California Gov. Jerry Brown just happened to have an editorial board meeting with the Chronicle the day Van Derbeken's story ran. Of course, I asked Brown about the bridge.

Brown answered, "Life isn't perfect." And: "S--- happens."

Having rattled the governor's cage, I received a phone call from a Caltrans spokesman, who arranged for me to hear Maroney's riff on "shakedown." No, he's not talking about the number done on California taxpayers. "Shakedown" is engineering slang for the settling that occurs as big projects find their angle of repose.

Maroney invited me to tour the bridge. I demurred. He insisted. And thus, on a Friday afternoon, I endeavored to ignore my white-knuckle fear of heights and focused on not looking down as I entered the hard underbelly of the 2.2-mile span.

Meanwhile, Maroney gave me a tutorial on bridge engineering. "Shakedown," Maroney explained, "is like you buy a new bicycle and at 30 days you want to retighten your brakes." With a bridge, gravity and heavy truckloads move parts and create the need for adjustment.

Maroney showed me the cable rods, as well as the holes to which some of the rods moved too close since the bridge opened. He sees the problem as eminently solvable.

Was the new span's signature single-anchor suspension design a problem?

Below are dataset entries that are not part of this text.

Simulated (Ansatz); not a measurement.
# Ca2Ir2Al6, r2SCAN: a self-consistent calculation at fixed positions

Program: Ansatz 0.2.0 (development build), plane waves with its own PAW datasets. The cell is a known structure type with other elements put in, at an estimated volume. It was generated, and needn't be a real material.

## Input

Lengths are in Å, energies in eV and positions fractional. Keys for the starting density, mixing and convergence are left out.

Like me, Maroney advocated a simpler bridge -- read: no cables -- that could be built quickly and preferably before an earthquake worse than Loma Prieta, which knocked down a big chunk of the span in 1989. Local officials, however, wanted a showy edifice. The community wanted cables. With cables, more things can go wrong, but a signature span is what the public wanted.

The new span's reputation took a hit in 2013 when workers tightened 96 anchor rods, which had been manufactured in 2008, and 32 cracked. It's never good when a construction project needs a retrofit before it's been open to the public. The state, Maroney noted, decided to put saddles around all 96 rods -- so it's safe, he said.

OK, but Sacramento still needs to repair the damage to the project's credibility.

And though he blames "shakedown" for the cable rod problem, Maroney was clear that the cause of the cracked anchor rods was "not shakedown at all." The culprit there was stress corrosion because of "susceptible" material -- and "an environment" made nasty by water. Something that shouldn't have gone wrong went terribly wrong.

The cost to taxpayers: $25 million.

Now the bridge is open. It's a hit; Maroney is a rock star, and the bridge is his baby. No workers died during construction. The public is jazzed by the beauty of the design. It looks better at night. New steel and state-of-the-art technology make for a safer commute. Bad things happen to good public works, but they're fixable. Don't worry. Be happy.

Another take: Regular bridge commuters already pay an extra $1,000 in higher tolls to fund the new span, so they might as well enjoy it.

Of course, it would be easier to appreciate the bridge if the responsible parties -- instead of commuters -- paid for their mistakes. So far, no contractors or politicians have paid a price.

The lack of urgency displayed by local leaders, including then-Oakland Mayor Jerry Brown, allowed a repair job that should have been completed more than a decade ago to drift. The public's acceptance of what turned into a 24-year construction schedule amplified the feeling that public safety wasn't a top priority in the Bay Area.

When I asked Brown who is responsible for the Bay Bridge, he answered, "The engineers." Harry Truman got it all wrong. The buck stops with the guys in hard hats.